The ups and downs of this week in politics
Are you confused by all the hoo-ha about Red Peak? Thought the political cup of tea was dead? Don’t worry, we’ve got your back. Here is this week’s definitive list of who’s up and who’s down in politics.
UP – Red Peak
It’s out with the Silver Fern and in with Red Peak. The Red Peak flag may not be everyone’s cup of tea but that’s exactly why it is growing in popularity. It’s the flag you back when you really want to ditch the old flag but don’t want to be so uncool as to back the same flag the Prime Minister wants.
David Seymour
UP – David Seymour
Any interview that starts with the words ‘‘the French love the Coq’’ is always going to end badly. The Act leader’s reaction the moment he realised his gaffe? Priceless. For the record he was comparing the French coq to the Silver Fern.
UP – Bromance
It was a trans-Tasman love-fest after Malcolm Turnbull rolled Tony Abbott as Australian prime minister and credited John Key as his motivation for doing so.
UP – Satire
MPs are finally ready to ditch a rule about using footage from Parliament TV to ridicule or mock them. The rule was imposed in 2007 by MPs worried youtube might make them look silly. Who needs YouTube?
DOWN– Penny pinching
After discovering it had been underpaying beneficiaries for years the Government introduced retrospective legislation making the underpayments legal, rather than reimburse them. As beneficiaries advocate Kay Brereton observed: ‘‘Would this happen if a parliamentary allowance was underpaid? I doubt it very much.’’
DOWN– Serco
The private prison operator keeps making headlines of the worst kind for Corrections Minister Sam Lotu-Iiga. The latest are over a string of breaches at its Mt Eden Corrections facility attracting more than $1 million in fines.

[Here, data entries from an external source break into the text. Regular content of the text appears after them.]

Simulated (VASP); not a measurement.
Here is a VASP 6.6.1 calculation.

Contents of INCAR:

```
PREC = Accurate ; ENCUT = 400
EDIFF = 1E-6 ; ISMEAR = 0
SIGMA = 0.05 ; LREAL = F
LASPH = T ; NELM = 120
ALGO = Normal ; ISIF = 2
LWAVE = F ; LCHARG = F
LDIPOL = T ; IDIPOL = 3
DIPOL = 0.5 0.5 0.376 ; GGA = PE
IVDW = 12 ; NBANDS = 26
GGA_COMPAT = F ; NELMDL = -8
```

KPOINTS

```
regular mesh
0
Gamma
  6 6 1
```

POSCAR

DOWN– Raiding the piggy bank
New Zealand has missed out on returns totalling $17.8 billion over the last six years as a result of National stopping contributions to the NZ Superannuation fund. And rubbing salt in the wound, there’s still no surplus.
Fail of the week
John Key and Labour leader Andrew Little for putting politics above resolving the impasse over Red Peak. After rejecting each other’s offer to sit down and discuss the matter over a cuppa, a furious exchange of letters and plenty of sledging, Key and Little refused to budge from their positions on the flag row.
Sledge of the week
‘‘If that’s Malcolm Turnbull’s ambitions, then I pity Australia.’’ Labour leader Andrew Little slaps down Turnbull’s praise of the Key Government’s record.